Arguments for funding infrastructure projects through tax reform have been increasingly voiced, most notably by Democrat Congressman John Delaney, who has introduced at least three related bills in the past two years, and President Barack Obama himself, who in previous statements has tied infrastructure funding to a change in the tax code.
However, a similar argument recently came from Paul Ryan, a Republican Congressman from Wisconsin who is also chairman of the House Ways and Means Committee.
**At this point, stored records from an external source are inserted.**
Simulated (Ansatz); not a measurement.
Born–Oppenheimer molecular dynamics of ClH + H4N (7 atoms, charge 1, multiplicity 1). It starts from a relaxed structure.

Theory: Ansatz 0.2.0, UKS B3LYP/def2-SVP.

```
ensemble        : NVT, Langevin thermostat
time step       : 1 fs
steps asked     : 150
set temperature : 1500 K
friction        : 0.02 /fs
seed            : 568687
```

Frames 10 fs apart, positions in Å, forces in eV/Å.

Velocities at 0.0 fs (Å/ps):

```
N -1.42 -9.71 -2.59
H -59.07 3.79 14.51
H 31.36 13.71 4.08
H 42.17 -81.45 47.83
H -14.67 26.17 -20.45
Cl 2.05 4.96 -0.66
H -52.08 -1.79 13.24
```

“We see tax reform, full and comprehensive tax reform as a 2017 project,” Ryan said at an event hosted by the Christian Science Monitor, a news organisation owned by the Church of Christ, Scientist. “But a down payment on that project in 2015 is very possible and it’s also a part of fixing our international rules, financing the Highway Trust Fund (HTF), so that project is still under way.”
Asked how the Highway Trust Fund and other infrastructure projects would be linked to tax reform, Ryan responded: “The only way repatriation works is if it is part of permanent reform going from a worldwide system to a more internationally competitive exemption system. Repatriation does not work – and we will not do – a temporary holiday.”
Repatriation, a provision which requires US companies to pay taxes on their foreign earnings, features prominently in Delaney’s Infrastructure 2.0 Act, a bill the Maryland Democrat introduced in late January. President Obama also included a similar proposal in his draft budget for 2016.
Both Infrastructure 2.0 and Obama’s proposal would require US companies to pay taxes on their foreign earnings now, as opposed to deferring payment indefinitely. Under current law, corporations do not have to pay taxes on revenues generated abroad until and unless they repatriate those funds.
Obama has also indicated in the past that he was opposed to giving companies a tax holiday that would result in lost revenues for the government and set a dangerous precedent.
Inversions are one of the main reasons “a sense of urgency to fix our international rules” exists, according to Ryan.
“So the repatriation works only if it is in reforming our international rules,” he reiterated, adding that “we have to exhaust the possibility that we can do that with the [Obama] administration. If we can’t, then we’ll go to Plan B, which is to put together a pay-for package for a multi-year highway bill.”
He acknowledged, however, that for the time being a short-term extension would be passed for the Highway Trust Fund “so that we can buy ourselves the time we need to try and put this together.”
HTF, the federal government’s primary funding mechanism for surface transportation projects was set to go bankrupt this past August. A short-term extension made it solvent through May 2015, at which point it is set to go bankrupt again.
Delaney welcomed Ryan’s comments, stating that his thinking on the topic was “smart and well-reasoned.”
“We will continue to make the bipartisan case for the Infrastructure 2.0 Act, which follows Mr. Ryan’s macro framing by permanently fixing our international tax system, creates a path for trillions of dollars of overseas cash to return to the US, funds a six-year highway bill and launches a massive US infrastructure investment programme,” he said in a statement.